But Rawle also had powerful friends. In 1782, he made a pilgrimage from London to Paris to visit with Franklin, then serving as the American ambassador, who issued Rawle a handwritten passport – and a ticket to a new life.
Of his visit to Paris and meetings with Franklin, Rawle wrote that his time there was “infinitely too short to gratify curiosity in a place too abundantly supplied with everything wonderful in art, but I had the pleasure of meeting or making friends. Dr. Franklin and his grandson are in perfect health.”
Careful records
Once back in Philadelphia, Rawle kept meticulous logs, now stored along with many of his books and other records in the Rawle Reading Room, a replica of a law firm library from the mid-19th century at the Temple University law school library. Many clients came to him to sort out disputes over inheritances, as was the case in the will of Dan Pegg, whose disputed estate involved pasture land in the Northern Liberties section of the city, now a hipster haven of course, but farmland back then.
A March 10, 1794, entry is an eight-page resolution for the Pennsylvania Society for Promoting the Abolition of Slavery.

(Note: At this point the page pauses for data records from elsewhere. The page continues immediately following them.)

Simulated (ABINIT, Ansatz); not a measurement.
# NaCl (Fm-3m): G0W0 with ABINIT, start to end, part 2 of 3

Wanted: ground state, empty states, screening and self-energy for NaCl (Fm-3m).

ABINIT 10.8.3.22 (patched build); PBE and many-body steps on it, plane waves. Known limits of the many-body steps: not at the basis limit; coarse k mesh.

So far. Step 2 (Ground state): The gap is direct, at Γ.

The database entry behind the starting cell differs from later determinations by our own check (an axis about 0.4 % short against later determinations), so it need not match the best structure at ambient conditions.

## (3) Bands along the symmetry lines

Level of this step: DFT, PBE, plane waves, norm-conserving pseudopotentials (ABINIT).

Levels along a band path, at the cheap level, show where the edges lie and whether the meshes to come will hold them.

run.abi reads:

“Slavery is not a natural but a political institution,” Rawle wrote. “It is the effect of avarice, supported by force or fraud. If the government which authorized slavery or permits slavery is dissolved, slavery is dissolved with it.”
A log entry in 1800 discusses an insurance claim for damages resulting from the seizure by “French loyalists” of the Philadelphia-based schooner Little Tom Butler, in the Caribbean.
A View of the Constitution of the United States of America, authored by Rawle, was regarded as the most authoritative legal text on the Constitution through the middle of the 19th century. In an odd twist, given his strong support for the abolition of slavery, Rawles’ book posited that the Constitution gave states the right to secede.
A Wild Ride
Rawle also argued cases before the U.S. Supreme Court, traveling to Washington by stagecoach once the capital was moved from Philadelphia. A remembrance, written by his friend Peter S. Du Ponceau, a noted linguist, lawyer, and first president of the American Philosophical Society in Philadelphia, describes a journey to Washington by Rawle and other lawyers with scheduled arguments before the court.
On the return trip, the horses panicked, running wild as the passengers threw themselves from the coach, fearing it might topple over the side of a bridge.
The horses were quickly brought under control, and no one was seriously hurt. But Du Ponceau writes that each of the passengers, apart from himself, allowed themselves to be “bled” by a Baltimore physician that evening to ward off any effects of ill health.
“Feeling perfectly well, I did not choose to submit to the operation,” Du Ponceau wrote.
William Rawle died April 12, 1836, just shy of his 77th birthday. Several generations of Rawles succeeded him at the firm, with the last, Francis Rawle, a founder of the American Bar Association, passing away in 1930.
It was Francis Rawle who brought Joseph Henderson to the firm in 1913, as the first non-Rawle partner.